But by degrees thoughtful students of geology have been led to perceive
that the earliest efforts of nature have been by no means the
grandest. Alps and Andes are children of yesterday when compared with
Snowdon and the Cumberland hills; and the so-called glacial epoch--that
in which perhaps the most extensive physical changes of which any
record remaining occurred--is the last and the newest of the
revolutions of the globe. And in proportion as physical
geography--which is the geology of our own epoch--has grown into a
science, and the present order of nature has been ransacked to find
what, 'hibernice', we may call precedents for the phenomena of the
past, so the apparent necessity of supposing the past to be widely
different from the present has diminished.

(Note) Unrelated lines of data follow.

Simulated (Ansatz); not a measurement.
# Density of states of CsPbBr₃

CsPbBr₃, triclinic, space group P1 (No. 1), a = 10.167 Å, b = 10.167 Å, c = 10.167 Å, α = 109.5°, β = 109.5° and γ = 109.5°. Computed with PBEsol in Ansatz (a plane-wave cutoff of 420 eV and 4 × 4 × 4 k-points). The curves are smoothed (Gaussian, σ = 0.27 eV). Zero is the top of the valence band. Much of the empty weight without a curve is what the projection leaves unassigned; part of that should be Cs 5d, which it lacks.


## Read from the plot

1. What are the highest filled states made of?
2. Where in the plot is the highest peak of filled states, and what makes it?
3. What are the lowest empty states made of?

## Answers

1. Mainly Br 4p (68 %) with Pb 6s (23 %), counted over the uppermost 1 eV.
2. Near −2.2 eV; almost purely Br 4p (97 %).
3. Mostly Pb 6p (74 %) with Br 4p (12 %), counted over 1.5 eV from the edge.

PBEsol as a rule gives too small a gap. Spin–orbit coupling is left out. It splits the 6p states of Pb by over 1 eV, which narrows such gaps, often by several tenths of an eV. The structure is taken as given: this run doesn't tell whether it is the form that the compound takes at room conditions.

The transporting power of the greatest deluge which can be imagined
sinks into insignificance beside that of the slowly floating, slowly
melting iceberg, or the glacier creeping along at its snail's pace of a
yard a day. The study of the deltas of the Nile, the Ganges, and the
Mississippi has taught us how slow is the wearing action of water, how
vast its effects when time is allowed for its operation. The reefs of
the Pacific, the deep-sea soundings of the Atlantic, show that it is to
the slow-growing coral and to the imperceptible animalcule, which lives
its brief space and then adds its tiny shell to the muddy cairn left by
its brethren and ancestors, that we must look as the agents in the
formation of limestone and chalk, and not to hypothetical oceans
saturated with calcareous salts and suddenly depositing them.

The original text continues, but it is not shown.